OECD: Number of degree-holders worldwide will reach 300 million by 2030
New research from the Organisation for Economic Co-operation and Development (OECD) highlights the dramatic increased investment in higher education around the world, and projects the number of university graduates will more than double between 2013 and 2030.
Benchmarking Higher Education System Performance is a wide-ranging study that explores the landscape for higher education – with a notable focus on participation, inputs, and outcomes – across the world’s largest and most developed economies.
“The share of young people achieving a higher education qualification has increased steadily in recent years,” says the report. “Across the OECD, the proportion of 25-34 year-olds with a higher education qualification is now larger than the proportion with upper secondary education only. Moreover, despite the growth in higher education attainment across the OECD in recent decades, the employment premium enjoyed by higher education graduates has remained steady. Young higher education graduates also attract a strong premium on earnings; on average bachelor’s graduates in the OECD earn one-third more, and master’s graduates close to two-thirds more, than those with upper secondary or post-secondary non-tertiary education.”
The economic imperatives that surround higher education are on full display in the report, which notes that economic development and success relies on the corresponding development of human capital – that is, on building “the knowledge, skills, competencies and other attributes embodied in individuals that are relevant to economic activity”. Higher education plays a critical role in this process and that explains in large part the continuing expansion of tertiary systems in many countries around the world, including within the massive Chinese and Indian economies.
“Apart from positive economic outcomes,” adds the OECD, “higher education graduates also tend to report more favourable social and health outcomes than those without a higher education qualification. They are less likely to report suffering from depression and more likely to report to be in good or excellent health, to volunteer, to indicate trust in others and to feel a sense of political [engagement and agency] than those with upper secondary or post-secondary non-tertiary education only.”
300 million on the horizon
Among OECD countries, the average rate of degree attainment among 25-to-34-year-olds is 44% (a figure that reaches above 50% in nine member states, including Canada, Japan and the United Kingdom).
The International Association of Universities estimates there are now 18,000 degree-granting institutions in 180 countries worldwide. Looking across OECD and G20 countries, the OECD projects that this expanding field of colleges and universities will graduate many more students by the end of the next decade. More specifically, the number of 25-34 year-olds with a university degree is forecast to grow from 137 million as of 2013 to 300 million by 2030.
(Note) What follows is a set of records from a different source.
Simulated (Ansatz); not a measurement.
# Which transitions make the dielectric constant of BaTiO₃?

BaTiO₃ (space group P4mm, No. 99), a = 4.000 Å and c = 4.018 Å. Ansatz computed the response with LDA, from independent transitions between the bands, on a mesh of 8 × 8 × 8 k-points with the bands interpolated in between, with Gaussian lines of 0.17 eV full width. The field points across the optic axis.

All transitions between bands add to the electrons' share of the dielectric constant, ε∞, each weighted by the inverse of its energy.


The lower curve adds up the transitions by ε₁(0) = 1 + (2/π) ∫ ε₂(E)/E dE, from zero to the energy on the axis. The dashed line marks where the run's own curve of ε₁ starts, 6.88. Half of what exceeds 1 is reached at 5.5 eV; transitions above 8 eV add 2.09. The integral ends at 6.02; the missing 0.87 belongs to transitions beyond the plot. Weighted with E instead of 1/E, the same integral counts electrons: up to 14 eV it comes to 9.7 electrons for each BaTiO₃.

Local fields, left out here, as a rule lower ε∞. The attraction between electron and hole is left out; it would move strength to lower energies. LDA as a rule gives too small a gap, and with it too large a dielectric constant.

The following chart highlights this expansion along with the shifting distribution of degree attainment by country. Within that base of 137 million degree-holders in 2013, for example, 17% were in China, 14% in the US, and 14% in India.
Looking ahead to 2030, we see a very different distribution projected with 27% expected to be in China and 23% in India. The US share of the global population of degree holders is projected to decline to 8% by that point.
Put another way, China and India together are forecast to be home to nearly half of world’s university graduates by 2030.
Speaking to University World News, Professor Mats Benner of the Lund University School of Economics and Management in Sweden observed that the OECD analysis, “Points at the shift in the global higher education and research system, with the continuous expansion of Asia and more modest growth in Europe and North America.
“The rise of Asia is not merely quantitative. Asia is leading the way in many areas of research and training, primarily in engineering.
“Europe, which possesses neither the globally leading universities of the United States nor the powerhouses of Asia, needs to capitalise on its strengths, inclusion, diversity, and history. This calls for a continued increase in investments and widened recruitment and participation in education.”
As we have noted elsewhere, the number of internationally mobile degree-seeking students has grown from just over two million in 1999 to more than five million as of 2016. This represents an average annual growth rate of 5% among OECD members and 6% for non-OECD countries.